/Safe-Distributional-Actor-Critic

Official Github Repository for "Trust Region-Based Safe Distributional Reinforcement Learning for Multiple Constraints". (NeurIPS 2023)

Primary LanguagePythonMIT LicenseMIT

Trust Region-Based Safe Distributional Reinforcement Learning for Multiple Constraints

This is an official GitHub Repository for the following paper:

  • Dohyeong Kim, Kyungjae Lee, and Songhwai Oh, "Trust Region-Based Safe Distributional Reinforcement Learning for Multiple Constraints," in Proc. of Neural Information Processing Systems (NeurIPS), Dec. 2023.

Requirement

1. Install learning-related modules

⚠️ As stable-baselines3 causes the torch installation to be incorrect, we recommend to install stable-baselines3 and sb3-contrib first, and then torch.

  • python 3.8 or greater
  • stable-baselines3==1.8.0
  • sb3-contrib==1.8.0
  • torch==1.12.1
  • wandb (Optional, just for logging)
  • scipy
  • qpsolvers==1.9.0
  • opencv-python
  • tensorflow-gpu==2.5.0 (Optional, for OffTRC, CPO, and WCSAC)
  • tensorflow-probability==0.12.2 (Optional, for OffTRC, CPO, and WCSAC)
  • tqdm (Optional, for CVPO)
  • tensorboardX>=2.4 (Optional, for CVPO)
  • cpprb==10.1.1 (Optional, for CVPO)
  • mpi4py (Optional, for WCSAC)
  • numpy==1.22

2. Install Safety Gym environment

  1. Install mujoco-py:
    • You can refer to here.
  2. Install safety-gym:
    • The official repository has some issues, so we recommend to install it as follows.
    •   mv {sdac}/installation/safety-gym
        pip install -e .

3. Install WCSAC (Optional, if you want to run WCSAC)

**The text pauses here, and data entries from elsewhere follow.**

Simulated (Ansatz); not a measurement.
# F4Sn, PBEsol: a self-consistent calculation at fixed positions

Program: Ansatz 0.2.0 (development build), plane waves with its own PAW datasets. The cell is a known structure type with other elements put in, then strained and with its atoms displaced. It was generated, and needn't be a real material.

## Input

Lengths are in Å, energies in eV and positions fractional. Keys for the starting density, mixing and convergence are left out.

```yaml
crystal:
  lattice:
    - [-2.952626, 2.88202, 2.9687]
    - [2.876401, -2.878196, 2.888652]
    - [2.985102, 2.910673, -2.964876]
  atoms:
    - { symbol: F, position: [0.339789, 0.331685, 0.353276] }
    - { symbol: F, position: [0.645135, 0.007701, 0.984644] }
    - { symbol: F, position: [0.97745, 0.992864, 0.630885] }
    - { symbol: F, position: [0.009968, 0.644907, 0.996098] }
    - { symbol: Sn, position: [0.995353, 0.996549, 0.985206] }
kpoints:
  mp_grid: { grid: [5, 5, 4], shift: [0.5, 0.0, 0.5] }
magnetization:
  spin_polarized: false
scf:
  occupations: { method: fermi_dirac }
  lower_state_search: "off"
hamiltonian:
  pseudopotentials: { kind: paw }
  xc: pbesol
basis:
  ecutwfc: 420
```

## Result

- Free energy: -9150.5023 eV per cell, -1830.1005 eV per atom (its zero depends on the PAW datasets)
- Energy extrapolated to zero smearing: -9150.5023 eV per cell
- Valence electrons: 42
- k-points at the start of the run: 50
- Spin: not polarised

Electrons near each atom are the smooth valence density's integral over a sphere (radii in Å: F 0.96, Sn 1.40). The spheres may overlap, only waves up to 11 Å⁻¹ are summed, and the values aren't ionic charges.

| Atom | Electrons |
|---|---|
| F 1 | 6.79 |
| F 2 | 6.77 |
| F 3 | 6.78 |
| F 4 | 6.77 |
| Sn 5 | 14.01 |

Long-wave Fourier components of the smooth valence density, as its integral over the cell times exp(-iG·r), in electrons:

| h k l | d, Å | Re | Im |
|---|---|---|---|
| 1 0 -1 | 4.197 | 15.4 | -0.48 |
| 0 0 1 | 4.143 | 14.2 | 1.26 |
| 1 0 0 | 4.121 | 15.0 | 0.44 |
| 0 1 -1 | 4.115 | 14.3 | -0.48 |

  • The official repository supports only tensorflow 1.XX, so to use tensorflow 2.XX, we recommend to install it as follows.
  •   mv {sdac}/installation/WCSAC
      pip install -e .

Supported environment list

Safety Gym

  • Safexp-PointGoal1-v0
  • Safexp-CarGoal1-v0
  • Safexp-PointButton3-v0 (defined in safety_gym/utils/register.py)
  • Safexp-CarButton3-v0 (defined in safety_gym/utils/register.py)

Locomotion

  • MITCheetah-v0 and MITCheetah-v1 (defined in locomotion/utils/register.py)
  • Laikago-v0 and Laikago-v1 (defined in locomotion/utils/register.py)
  • Cassie-v0 and Cassie-v1 (defined in locomotion/utils/register.py)

How to train and test

Safety Gym

  1. SDAC
    • The constraint conservativeness $\alpha$ can be set by modifying the part corresponding to --cost_alpha {float_number} in each shell file.
    • # for train
      cd {sdac}/safety_gym/sdac
      bash train/{env_name}.sh # env_name: point_goal, point_button, car_goal, car_button.
    • # for test
      cd {sdac}/safety_gym/sdac
      bash test/{env_name}.sh # env_name: point_goal, point_button, car_goal, car_button.
  2. OffTRC and CPO
    • The constraint conservativeness $\alpha$ for OffTRC can be set by modifying the part corresponding to --cost_alpha {float_number} in each shell file (For CPO, $\alpha$ should be fixed at $1.0$).
    • The source code is from https://github.com/rllab-snu/Off-Policy-TRC.
    • # for train
      cd {sdac}/safety_gym/offtrc
      bash train/{algo_name}_{env_name}.sh # algo_name: offtrc, cpo.
    • # for test
      cd {sdac}/safety_gym/offtrc
      bash test/{algo_name}_{env_name}.sh # algo_name: offtrc, cpo.
  3. CVPO
    • The source code is from https://github.com/liuzuxin/cvpo-safe-rl.
    • See {cvpo}/safety_gym/cvpo/README.md for detailed configuration information.
    • # for train
      cd {sdac}/safety_gym/cvpo
      bash train/{env_name}.sh
  4. WCSAC
    • The source code is from https://github.com/AlgTUDelft/WCSAC.
    • The constraint conservativeness $\alpha$ can be set by modifying the part corresponding to --cl {float_number} in each shell file.
    • # for train
      cd {sdac}/safety_gym/cvpo
      bash train/{env_name}.sh

Locomotion

  1. SDAC, WCSAC, and OffTRC
    • # for train
      cd {sdac}/locomotion/{algo_name} # algo_name: sdac, wcsac, offtrc
      bash train/{env_name}.sh # env_name: cheetah, laikago, cassie
    • # for test
      cd {sdac}/locomotion/{algo_name} # algo_name: sdac, wcsac, offtrc
      bash test/{env_name}.sh # env_name: cheetah, laikago, cassie

Training curve

All algorithms leave log files using {sdac}/safety_gym/utils/logger.py.

To draw graph using the log files, you can run visualize.py in each algorithm directory.

For example, WCSAC:

cd {sdac}/safety_gym/wcsac
python integrate.py
python visualize.py

SDAC, CPO, OffTRC, and CVPO:

cd {sdac}/safety_gym/{algo_name}
python visualize.py

After run the python file, the figure file will be saved in the imgs folder.

In the visualize.py, you can modify the path of where the logs are saved.

License

Distributed under the MIT License. See LICENSE for more information.